Tuesday, 15 May 2018

Spotify Monthly Selections May

I'm feeling a little more uptempo this time. In the spirit of last month's selections I decided to stretch my house legs once again and put together this little concoction for you. I didn't want to re-tread the filter/french territory as much this time, and once again I was surprised at the depth of selections on offer through spotify. Seems they've massively expanded their catalogue since I last used them in my early Uni days.

I was running a little short on selections so there is some more electro-house styled stuff in the middle from MSTRKRFT and Siriusmo, but the real meat of this month is the final 5 anyway. I've always liked deep house, but I made the mistake of trying to seriously expand into the genre when it became the hip new thing and the waters got very muddied. I wouldn't mind but the stuff that gets billed as deep house these days is sofar from what I'm familliar with I'd hsitate to call it the same genre. So I compiled a few of my favourites new and old, I could listen to Soichi Terada's Purple Haze all day, and Laurent Garnier's Last Tribute From The 20th Century somehow slipped past me all these years, which is a massive shame because I am madly in love with that bassline on it.
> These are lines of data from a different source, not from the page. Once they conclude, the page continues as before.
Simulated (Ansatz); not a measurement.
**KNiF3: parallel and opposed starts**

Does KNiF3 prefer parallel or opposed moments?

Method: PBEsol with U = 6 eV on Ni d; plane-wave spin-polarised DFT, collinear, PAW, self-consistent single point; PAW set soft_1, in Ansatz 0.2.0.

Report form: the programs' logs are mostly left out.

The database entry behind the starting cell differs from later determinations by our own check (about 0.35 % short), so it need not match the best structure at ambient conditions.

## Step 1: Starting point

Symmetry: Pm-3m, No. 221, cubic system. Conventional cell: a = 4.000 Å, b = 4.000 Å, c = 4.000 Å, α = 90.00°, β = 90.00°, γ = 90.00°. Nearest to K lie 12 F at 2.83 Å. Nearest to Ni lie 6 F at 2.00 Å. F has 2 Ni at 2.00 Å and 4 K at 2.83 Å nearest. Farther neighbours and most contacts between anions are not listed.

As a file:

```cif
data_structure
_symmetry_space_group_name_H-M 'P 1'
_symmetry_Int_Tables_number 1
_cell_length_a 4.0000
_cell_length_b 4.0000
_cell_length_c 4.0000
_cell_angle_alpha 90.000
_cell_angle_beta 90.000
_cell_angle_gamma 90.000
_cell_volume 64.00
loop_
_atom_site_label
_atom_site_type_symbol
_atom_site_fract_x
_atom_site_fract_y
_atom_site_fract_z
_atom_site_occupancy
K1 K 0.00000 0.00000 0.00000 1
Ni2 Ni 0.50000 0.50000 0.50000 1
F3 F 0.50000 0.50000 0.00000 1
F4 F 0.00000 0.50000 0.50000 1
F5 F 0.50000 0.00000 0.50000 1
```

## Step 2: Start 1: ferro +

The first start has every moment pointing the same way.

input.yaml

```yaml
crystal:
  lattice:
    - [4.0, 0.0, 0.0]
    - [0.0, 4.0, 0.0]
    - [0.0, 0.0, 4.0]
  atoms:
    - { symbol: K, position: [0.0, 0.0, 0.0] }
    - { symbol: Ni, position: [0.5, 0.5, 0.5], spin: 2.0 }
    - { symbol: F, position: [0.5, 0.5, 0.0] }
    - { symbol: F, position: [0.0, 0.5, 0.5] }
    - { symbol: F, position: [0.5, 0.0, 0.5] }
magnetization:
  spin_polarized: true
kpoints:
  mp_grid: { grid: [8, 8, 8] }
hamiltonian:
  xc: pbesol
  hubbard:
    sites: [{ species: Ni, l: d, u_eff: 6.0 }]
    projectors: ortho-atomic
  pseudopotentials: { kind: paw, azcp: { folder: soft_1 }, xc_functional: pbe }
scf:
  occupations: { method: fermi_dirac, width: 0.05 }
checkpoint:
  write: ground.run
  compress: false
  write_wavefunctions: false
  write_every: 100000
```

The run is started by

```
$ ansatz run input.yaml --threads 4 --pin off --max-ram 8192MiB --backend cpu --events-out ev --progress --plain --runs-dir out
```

Also featured is Octave One's Burujha, a tune I was introduced to via Ford & Lopatin's (FKA Games) mixtape called Spend The Night With. It's a real mixed bag of genres what with a couple of Enya tunes on there, but nestled i nthe mix is this lovely slice of Detroit goodness that I've not been able to get out of my head since. What's a deep house selection without the one and only Mr. Fingers? hailing form the 80's, Can You Feel It? is top tier deep house to this very day. For the final tune I wanted A:Xus' Callin' You (Baghdad Cafe) but unfortunatley it's not available on spotify in full. So instead I went with a more recent release of his, the ever-so-slightly melancholy Suite Disappointment, which features the same Vocal House style that I wanted Callin' You for, so it all worked out in the end!